The earth, millions upon millions of cubic meters, was shifted mainly in the “Pithat Shalom” area in the southwest, where 10 new settlements are being prepared as the “fallback position” for the soon-to-be-ceded Pithat Rafah, south of the Gaza Strip.

For thousands of years, wind and weather have piled up massive send dunes in the area, which would make cultivation impossible. The massive earth-movers and bulldozers plough through the dunes and literally shift them physically, to restructure the topography and facilitate forming.

To judge by the Pithat Rafah experience (the kibbutzim and moshavim there are also prepared by the JNF), the farming can quickly become lucrative and satisfying.
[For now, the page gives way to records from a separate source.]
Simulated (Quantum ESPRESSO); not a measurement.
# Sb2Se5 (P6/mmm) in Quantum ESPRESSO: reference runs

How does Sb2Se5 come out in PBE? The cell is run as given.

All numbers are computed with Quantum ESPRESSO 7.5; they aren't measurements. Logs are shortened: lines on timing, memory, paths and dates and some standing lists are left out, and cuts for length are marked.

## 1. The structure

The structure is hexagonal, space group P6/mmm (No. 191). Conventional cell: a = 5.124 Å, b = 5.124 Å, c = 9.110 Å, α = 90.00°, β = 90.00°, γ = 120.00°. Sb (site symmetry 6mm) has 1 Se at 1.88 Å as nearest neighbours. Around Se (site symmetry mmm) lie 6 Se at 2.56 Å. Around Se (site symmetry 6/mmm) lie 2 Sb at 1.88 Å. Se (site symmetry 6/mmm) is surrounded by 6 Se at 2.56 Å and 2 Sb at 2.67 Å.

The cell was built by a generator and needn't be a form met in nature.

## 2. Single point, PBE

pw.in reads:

In view of the light political schedule, the work of Pithat Shalom is proceeding says Rivlin, literally around the clock–in three shifts. In scope, time and volume, therefore, he says, it is an impressive performance “even by international criteria.” To share up the newly-exposed farm-lands and prevent a reencroachment by the sand, the earth-moving is followed by the planting of miles of windbreakers.

ACTIVITY IN THE GALILEE

While the Pithat Shalom project is certainly the focus of JNF’s efforts at this time, it does not exhaust the JNF’s capacities. During the same 12-month period under review, April 1979 to April 1980, JNF opened up some 100 kilometers of roads in the Galilee, most of them access roads to the new “mitzpim” (lookout settlements) that the government and the World Zionist Organization are setting up on strategic high land in the area.

The basic aim is to attract young Jewish settlers and thereby bolster the Jewish presence in the Galilee, which, over recent years, had been becoming more and more homogeneously Arab.

There were “no incidents,” Rivlin notes, “no scandals.” Not one inch of privately owned Arab land was touched against the owner’s will And, equally important, the new roads and new settlements–whose basic infrastructure is another JNF responsibility–are not a visual blight upon the delicate scenery of the Galilee. We are changing the scene without harming the scenery,” the JNF chairman observes. The mitzpim are beginning to be settled now, he continues, “though not at the pace that we would like to see.”

Taken together, these two major projects–carried out simultaneously with the JNF’s ongoing work at dozens of local sites–represent, says Rivlin, “a supreme challenge to our operating capacity, a challenge that we are successfully meeting.”

Most of the heavy equipment and its operators are sub-contracted, but JNF has maintained its policy of owning at least 25 percent of the machinery itself. This has meant massive purchases of expensive “iron monsters” abroad. The supervisory staff, moreover, and the planners and landscapers, are all JNF personnel.

ENTHUSED WITH THE ZIONIST IDEAL

“They are genuinely enthused with the Zionist ideal,” says the chairman of this team of dedicated professionals. He notes that their pay is invariably less than that of the men working for the private contractors. The JNF’s forestry department–perhaps better known, than the earth-movers–is not resting on its laurels either. This year’s planning calls for 6000 acres of wasteland to be planted with saplings.

During recent years, Rivlin notes, the JNF forests have begun changing the ecology of the country and the life-style, especially the recreational life-style, of the people. On last independence Day, for instance, an estimated one million Israelis spent the holiday picnicking in the woods, where the JNF has installed scores of landscaped “active recreation” centers, with rustic-design exercise apparatus that adults can use and enjoy while the children play in the mock forts, bridges and streams.

COORDINATION WITH LOCAL AUTHORITIES

Rivlin stresses that the JNF’s policy now is to develop these recreation areas in close coordination with the local authorities. In the old days, the groves were planted by out-of-work immigrants whom the JNF employed more out of charity than out of long-term planning and design.

Today, however, every park and forest is calculated to serve a specific hinterland, and the nearby towns and villages are asked to share in the planning and the maintenance. One result has been a marked decline in the incidence of vandalism against the JNF facilities. Local people are beginning to take pride in their parks, says Rivlin, and look after them.

Looking ahead, the JNF chairman points to two major recreational projects: a “desert park” already being created at Timna, north of Eilot, in an area of 70 square kilometers; and a rural tourism development around Mount Meron in the Galilee.